A senior intelligence official at the US Department of Homeland Security says he was pressured to downplay the threat of Russian election interference as it “made the president look bad”.
In a whistleblower complaint, Brian Murphy said he was demoted for refusing to alter reports on this and other issues, including white supremacy, as directed by the agency’s leadership.
The directives, he claims, were illegal and an abuse of authority.
The White House has denied the claims.
The complaint was released by the Democrat-led House Intelligence Committee, which has asked Mr Murphy to testify to Congress later in the month.
What are the allegations involving Russia?
The whistleblower reprisal complaint, filed on Tuesday, sets out a number of allegations against former Department of Homeland Security Secretary Kirstjen Nielsen, current Acting Secretary Chad Wolf and his deputy Ken Cuccinelli.
Mr Murphy says that, between March 2018 and August 2020, there was a “repeated pattern of abuse of authority, attempted censorship of intelligence analysis and improper administration of an intelligence program related to Russian efforts to influence and undermine US interests”.
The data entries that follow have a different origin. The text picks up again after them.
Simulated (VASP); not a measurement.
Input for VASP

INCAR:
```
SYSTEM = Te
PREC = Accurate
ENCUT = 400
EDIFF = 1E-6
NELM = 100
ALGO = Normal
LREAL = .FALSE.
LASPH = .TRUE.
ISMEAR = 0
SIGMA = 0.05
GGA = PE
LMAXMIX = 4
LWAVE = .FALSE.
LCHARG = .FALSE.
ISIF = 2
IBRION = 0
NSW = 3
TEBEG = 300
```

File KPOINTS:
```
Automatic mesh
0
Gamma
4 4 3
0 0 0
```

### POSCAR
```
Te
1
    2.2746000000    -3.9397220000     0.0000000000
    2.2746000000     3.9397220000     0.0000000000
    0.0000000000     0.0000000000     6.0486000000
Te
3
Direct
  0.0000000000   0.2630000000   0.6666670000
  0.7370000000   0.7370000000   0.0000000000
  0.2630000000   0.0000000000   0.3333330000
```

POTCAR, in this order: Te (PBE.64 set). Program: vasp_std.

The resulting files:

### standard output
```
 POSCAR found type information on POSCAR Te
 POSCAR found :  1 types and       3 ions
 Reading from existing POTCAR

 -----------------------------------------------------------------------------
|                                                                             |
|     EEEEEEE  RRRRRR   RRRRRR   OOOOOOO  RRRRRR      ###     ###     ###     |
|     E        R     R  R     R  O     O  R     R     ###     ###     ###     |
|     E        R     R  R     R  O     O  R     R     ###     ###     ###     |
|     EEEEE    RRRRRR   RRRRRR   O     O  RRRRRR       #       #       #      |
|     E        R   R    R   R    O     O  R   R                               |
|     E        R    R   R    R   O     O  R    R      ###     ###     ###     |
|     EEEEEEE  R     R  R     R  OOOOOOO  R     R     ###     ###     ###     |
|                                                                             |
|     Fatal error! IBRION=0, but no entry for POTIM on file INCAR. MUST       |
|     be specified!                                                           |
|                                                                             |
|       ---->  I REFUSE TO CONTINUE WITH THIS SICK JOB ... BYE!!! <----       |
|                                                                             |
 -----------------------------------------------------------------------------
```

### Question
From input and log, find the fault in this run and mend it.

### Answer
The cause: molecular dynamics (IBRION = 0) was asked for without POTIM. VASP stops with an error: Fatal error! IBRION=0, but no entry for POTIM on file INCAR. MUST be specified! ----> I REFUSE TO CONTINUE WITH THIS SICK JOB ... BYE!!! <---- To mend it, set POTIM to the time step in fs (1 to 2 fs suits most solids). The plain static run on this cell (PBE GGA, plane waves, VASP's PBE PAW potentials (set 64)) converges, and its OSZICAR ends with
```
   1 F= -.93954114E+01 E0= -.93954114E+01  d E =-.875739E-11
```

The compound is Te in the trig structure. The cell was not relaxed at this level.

In mid-May 2020, he was instructed by Mr Wolf to “cease providing intelligence assessments on the threat of Russian interference… and instead start reporting on interference activities by China and Iran”. These instructions came directly from White House National Security Adviser Robert O’Brien, the complaint says.
Mr Murphy refused to comply “as doing so would put the country in substantial and specific danger”, but in July he was told the intelligence report should be “held” because it “made the president look bad”.
The complaint says Mr Murphy was then removed from future meetings and in July was effectively demoted form acting secretary and principal deputy under secretary to assistant to the deputy under secretary in the management division.
What other allegations are made?
Mr Murphy claims he was under pressure from the White House to exaggerate the number of migrants with links to terrorism on the US-Mexico border.
“He declined to censor or manipulate the intelligence information,” the complaint says.
The complaint also alleges that former Secretary Nielsen knowingly provided “false material information” about known or suspected terrorists apprehended at the US-Mexico border during testimony before two House committees, in December 2018 and March 2019.
That happened as the Trump administration was introducing a number of tougher measures to curb the flow of undocumented migrants reaching the border and making the case for a wall.
He said Ms Nielsen’s testimony in March 2019 included an inflated number and “constituted a knowing and deliberate submission of false material information”. Ms Nielsen resigned from the post a month later, following complaints from Mr Trump that she was not tough enough on immigration.
The complaint also details a clash with Mr Cuccinelli over a report into white supremacist groups.
“Mr Cuccinelli stated that Mr Murphy needed to specifically modify the section on White Supremacy in a manner that made the threat appear less severe, as well as include information on the prominence of violent “left wing” groups.”
Mr Murphy declined saying “it would constitute censorship of analysis and the improper administration of an intelligence program”.